Iron Maiden: The Final Frontier, Album Review

Iron Maiden: The Final Frontier, Album Review

ARTIST: Iron Maiden
ALBUM: The Final Frontier
LABEL: EMI/UME
RELEASE DATE: August 17, 2010
stars

A Bit of Nostalgia

Photo by John McMurtie
Written by Travis Reilly

Often, when an iconic rock act releases its 15th studio album, a savvy music critic spends more column inches discussing the band’s historical significance than they spend actually critiquing the music they’ve been tasked to review. This is because tenured artists become complacent and then their music suffers. Providing a great deal of non-vital context is one way in which a sympathetic evaluator might wax poetic for hundreds of words without ever having to type “mediocre.” Rock journalists were once fans too and no one really wants to slay their idols.
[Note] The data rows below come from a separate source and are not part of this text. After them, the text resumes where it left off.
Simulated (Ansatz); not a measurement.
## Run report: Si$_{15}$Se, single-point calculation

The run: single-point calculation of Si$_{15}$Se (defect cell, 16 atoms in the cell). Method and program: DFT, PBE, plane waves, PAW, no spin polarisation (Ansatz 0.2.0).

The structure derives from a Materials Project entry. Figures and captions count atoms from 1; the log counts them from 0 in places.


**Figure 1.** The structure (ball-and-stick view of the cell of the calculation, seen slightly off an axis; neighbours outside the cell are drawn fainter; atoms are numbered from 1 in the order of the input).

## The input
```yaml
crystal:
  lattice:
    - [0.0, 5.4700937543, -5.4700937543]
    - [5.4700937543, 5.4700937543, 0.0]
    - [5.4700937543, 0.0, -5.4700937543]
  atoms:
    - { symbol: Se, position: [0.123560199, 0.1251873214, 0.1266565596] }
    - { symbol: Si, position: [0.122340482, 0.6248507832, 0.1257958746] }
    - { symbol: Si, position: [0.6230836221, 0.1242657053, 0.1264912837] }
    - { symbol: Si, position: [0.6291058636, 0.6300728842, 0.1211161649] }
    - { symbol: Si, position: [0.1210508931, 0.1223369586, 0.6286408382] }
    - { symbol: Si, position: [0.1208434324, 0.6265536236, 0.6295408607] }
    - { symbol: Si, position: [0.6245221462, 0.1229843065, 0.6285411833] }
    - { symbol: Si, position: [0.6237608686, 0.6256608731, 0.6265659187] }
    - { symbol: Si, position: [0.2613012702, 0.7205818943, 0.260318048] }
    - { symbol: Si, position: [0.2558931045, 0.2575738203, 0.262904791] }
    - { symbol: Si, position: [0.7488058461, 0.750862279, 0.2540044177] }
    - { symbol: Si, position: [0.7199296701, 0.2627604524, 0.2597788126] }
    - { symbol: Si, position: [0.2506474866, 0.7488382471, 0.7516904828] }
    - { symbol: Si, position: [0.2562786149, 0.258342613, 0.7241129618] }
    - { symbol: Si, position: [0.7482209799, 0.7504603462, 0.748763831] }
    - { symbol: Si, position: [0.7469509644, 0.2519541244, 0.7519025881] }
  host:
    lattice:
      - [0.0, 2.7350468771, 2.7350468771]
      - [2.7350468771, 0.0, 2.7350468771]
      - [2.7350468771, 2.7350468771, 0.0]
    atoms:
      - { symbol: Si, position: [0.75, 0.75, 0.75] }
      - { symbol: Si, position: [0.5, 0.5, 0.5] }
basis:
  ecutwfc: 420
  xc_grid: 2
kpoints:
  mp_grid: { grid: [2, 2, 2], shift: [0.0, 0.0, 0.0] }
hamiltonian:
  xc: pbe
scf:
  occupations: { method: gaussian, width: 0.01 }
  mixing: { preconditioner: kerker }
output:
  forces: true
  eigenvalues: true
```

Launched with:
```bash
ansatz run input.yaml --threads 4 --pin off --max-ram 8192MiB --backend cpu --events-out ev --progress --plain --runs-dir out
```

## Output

Iron Maiden is different than most bands with a 35 year repertoire because The Final Frontier is rather good. It’s not merely a “worthy effort from seasoned veterans”; there are no caveats, disclaimers, or asterisks. It’s a legitimately good album.

So we can dispense with any diversionary history lessons or personal anecdotes and focus instead on these ten quality songs.

Much of the Iron Maiden’s longtime success is directly attributable to composer, writer, bassist, and founding member Steve Harris but he spends the first few minutes of the album waiting in the wings. “Satellite 15… The Final Frontier” does what every excellent opener must: it sets the tone and cultivates anticipation. The song’s first half is simple, almost primal. Nicko McBrain’s drums are tribal and all three guitarists rev the engines on their six-string hotrods. After Bruce Dickinson’s operatically intoned first verse, the entire band kicks into overdrive and delivers a supremely satisfying bit of nostalgia.

Harris’ skills are more blatantly represented on track two, “El Dorado.” His galloping bass line might well be a methamphetamine-infused rendition of the opening riff from Heart’s “Barricuda.” Dave Murray throws the cherry on top with several sweet, progressively intense guitar solos near the track’s end. Narrative triviality aside (“Greed, lust, and angry pride / It’s the same old, same old ride”), “El Dorado” is a fine choice for a first single.

Like the vast majority of releases, The Final Frontier is not without a few lemons. “Coming Home” is a paint-by-numbers power ballad — a forgettable series of predictable arpeggios combined with ho-hum lyrical contrivances. Only an engaging solo near the song’s climax saves it from complete mediocrity. “The Alchemist,” plagued by contrived drum fills and Deliverance inspired dueling guitar work, is the worst offender. Mercifully, it’s also the shortest song.

“Mother of Mercy” is interesting because it’s where The Final Frontier permanently shifts gears. After a sluggish build-up over the song’s first verse, the band takes off in an unexpected direction around the ninety second mark. Iron Maiden sheds that old New Wave of British Heavy Metal sound and embraces a richer, more cerebral texture. Incorporating elements of progressive rock is unexpected, if not risky, but it pays off nicely in the album’s second half.

There’s a bit of an epic quality to each of the four lengthy tracks rounding out the album. Dickinson tells two engaging stories with his low-registry on “The Talisman” and “Starblind,” but “When the Wild Wind Blows” is the saddest, spookiest ballad (and one of longest songs Iron Maiden has ever recorded). It’s an appropriate finale. Each band member has an opportunity to shine with the layered multitude of instrumental solos.